Even if bitcoins were being marketed as all that - hell, especially - I'd still be here telling you guys how much they suck. A cooperative banking system built on mutual trust? Please. It's a game of chumps.

So far I've heard their main utility is to evade the government and banks. This does not strike me as overwhelmingly convincing in its own right, especially as I do not consider there to be anything wrong with fiat currency nor paying taxes nor subsidizing banks' reinvestments - at least insofar as I have to accept that there is currency to exist in the first place.

But I will admit if I was more deluded in a different way I might be cheerleading for bitcoins. There go I but for the grace of god etc.

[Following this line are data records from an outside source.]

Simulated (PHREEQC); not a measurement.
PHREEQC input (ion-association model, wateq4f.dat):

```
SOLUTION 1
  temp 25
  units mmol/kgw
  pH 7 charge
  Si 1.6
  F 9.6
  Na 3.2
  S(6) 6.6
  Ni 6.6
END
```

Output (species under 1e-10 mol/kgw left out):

But by all means, continue to assassinate my character, because how cool is it to transfer in anonymous crypto currency? Yeah, 99%, down with fat cats, etc.
 
Okay, well, carry on paying big banks 5-10% to transfer money, instead of using technology to eliminate these nonsensical, pointless fees. I mean, you're really doing yourself a disservice by not even acknowledging that there are advantages to using BitCoin to as a medium of exchange, whatever disadvantages might also exist in tandem.

To be clear, do you deny that transferring money from the UK to my family in America or South America would be a hell of a lot cheaper if we used BitCoin as the medium, rather than Western Union/Moneygram/etc or a direct bank transfer?
 
Nonsensical, pointless fees, huh? So let me get this straight. You pay 0% to convert to bitcoins and back? And the wallet transfer system which you must download a transfers record to use is worth the difference?

Maybe it is. I can't tell you what your own time is worth. But I do know that the volatility of bitcoins (dropping 200 bucks in the blink of an eye) means i would be leery to use them even for an eye-blinking transfer.

Theoretical all-in-one service that eliminates that possibility only charging an exchange fee, not a transfer fee? That'd be pretty nice I guess.
 
The fees are nonsensical and pointless because banking these days is all done electronically; transferring money from one account into another is basically costless. In fact, the UK banks have pretty much admitted that it is costless when the UK banking regulator challenged its fee structure: what they said was that these fees covered not the cost of the transfer, but the cost of actually having a bank account itself (this is an arcane, wonkish legal argument that happened in 2007 so I don't expect you to know anything about it). As a result of those legal cases, and the courts not finding the banks' arguments convincing, bank transfers within the UK are now not only free, they are mostly instantaneous as well (previously they took 5-7 days to "clear" -- which was another nice money spinner for the banks, as they didn't have to pay interest to either account during this time). The only reason they charge fees is because they can get away with charging fees -- once the regulators stepped in in the UK, they were forced to stop.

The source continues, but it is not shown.